Stop trying hard, just make it simple and easy I remind myself over and over. There’s no point to be creative when they are much happier with the simple dishes. So what if I made it gazillion times. Do I want them to eat or do I want to satisfy my needs to be creative?
I always try to come up with a new good cauliflower and I always end up making this unbeatable cauliflower recipe.
It’s a side dish that never makes it to the dining table – I try to block small and big hands off the tray but it’s impossible. I can’t blame them, it’s crunchy, slightly sweet and very smoky. I can’t even stop myself. What the heck, lets eat it now.
- 1 large cauliflower
- ¼ cup canola oil mixed with 1 tablespoon smoked (or sweet) paprika
- Sea salt
- Preheat the oven to 425°F (200°C). Line a roasting or baking pan with baking paper.

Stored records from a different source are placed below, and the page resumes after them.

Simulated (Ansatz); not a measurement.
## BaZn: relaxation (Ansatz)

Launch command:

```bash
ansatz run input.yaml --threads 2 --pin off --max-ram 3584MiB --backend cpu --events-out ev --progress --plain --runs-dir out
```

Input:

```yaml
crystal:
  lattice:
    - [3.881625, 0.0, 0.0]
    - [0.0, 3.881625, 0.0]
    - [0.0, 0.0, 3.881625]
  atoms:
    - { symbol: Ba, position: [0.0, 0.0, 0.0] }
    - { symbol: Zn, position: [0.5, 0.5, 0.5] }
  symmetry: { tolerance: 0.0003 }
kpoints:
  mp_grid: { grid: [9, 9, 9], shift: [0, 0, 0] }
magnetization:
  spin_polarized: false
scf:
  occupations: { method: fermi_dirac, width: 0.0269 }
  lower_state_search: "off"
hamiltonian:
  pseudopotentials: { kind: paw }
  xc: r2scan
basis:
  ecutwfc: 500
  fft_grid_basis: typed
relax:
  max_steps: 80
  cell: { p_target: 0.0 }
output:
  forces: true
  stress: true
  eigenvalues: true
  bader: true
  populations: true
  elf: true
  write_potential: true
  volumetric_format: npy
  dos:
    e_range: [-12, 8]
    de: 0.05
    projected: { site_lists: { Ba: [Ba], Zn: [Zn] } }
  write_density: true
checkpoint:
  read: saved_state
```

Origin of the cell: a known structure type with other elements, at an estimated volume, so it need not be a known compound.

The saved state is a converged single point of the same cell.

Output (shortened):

- Cut the cauliflower into small florets – You can either separate the florets with your hands or slice the cauliflower widthwise with a knife.
- Put the cauliflower in an oven tray and pour over the oil-paprika mixture. Sprinkle salt and toss it with your hands. The florets should be coated in oil.
- Put the tray in the oven. Roast for 10 minutes then flip the cauliflower with a spatula and continue to roast for 5 minutes until the cauliflower is golden-reddish and tender. Serve immediately.